Friday, September 2, 2011

Supplemental Log

Since there is no school today and I wanted to post something here is what Shannon wrote about 8/22, the day I was out of town and didn’t get to talk to X about his day.

Mommy’s perspective b/c daddy had to be out of town for a family emergency (guest blogger)!






This was the first day to officially not walk Kindergartners in, and he asked, “Don’t you want to walk me in?” Mommy: “Of course I do, but the teachers want you to start walking in by yourself. I would walk you in every day until you go to college, but you will grow tired of that. I will walk you to the door.”

When we arrived, Xavier and his friends had their normal conversation about E seeing “him walk from his car,” as she bounced down the steps. Well his good friend, T, that he talks w/ each morning caught us sitting in the car. She was upset that he had beat her to school, but delighted that she saw him in the car.

So the kids are talking and playing in the breezeway and T sees the Principal and says, “That’s the Principal!” The Principal says, “And that is a good little boy.” T says, “But I was the one that said it, and I am not a boy.” X gets very tickled about this and the Principals amends with, “Two good children”.
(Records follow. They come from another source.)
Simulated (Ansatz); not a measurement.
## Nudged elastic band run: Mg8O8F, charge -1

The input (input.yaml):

When it is finally time to go in; X lingers back from the group with me and his little brother. He is staring at the doors so I offer to walk him to the bottom of the stairs. He smiles and enters. At the bottom, he slows again, and I tell him to catch up to his friends. He looks sad and shuffles on w/ a pouty lip. I start off, but then look around the corner and he was looking back for me (oh my aching heart) and I receive the best, biggest, most beautiful smile. Then the smile falls and he blows out a puff of air and shuffles on down to the cafeteria alone.
 


When I get to his grandmother’s house he greets me with, “Well, all I remember about the day was…” and I don’t remember what he said after this b/c I was too busy laughing at the fact that he sounded like an adult and his mannerisms were priceless. He wrinkled his face up as if he were thinking REALLY hard.

I asked if his “share with the group bag had been chosen, and with great commotion he said that his bag did not get picked and he rolled his eyes and said that the teacher ONLY picked three of them, and some kids had to take theirs’ back and some didn’t, and he left his, and he guessed the ones that presented took theirs’ back. He said this in one big exasperated breath.

So then he begins to talk about how he gets to push the lunch box cart, and was proud of it until later in the day when he realized that he is not the door holder or the leader of the line to lunch. “I put the lunch stuff on it and push it over to the wall with a bunch of other lunch carts.”
Then he begins to tell me that he “Got to go to the upstairs.” To someone “maybe called guidance.” The teacher is REALLY nice and he gets to go there each day to color and read. And he repeats, the teacher is REALLY, REALLY nice. She just really must have made a good impression.

And then with the most excitement I have seen from him he shouts, “And guess what section they opened today mommy!!! They have an iPod section, and there are little tiny iPods like the one daddy has and on the second page they have games for KIDS.” So I asked if this was the section he played in, and he said, “No”. So then I tried to figure out HOW they decide sections, and I have no clue!


And then we arrived home and all he was focused on was eating supper and playing basketball.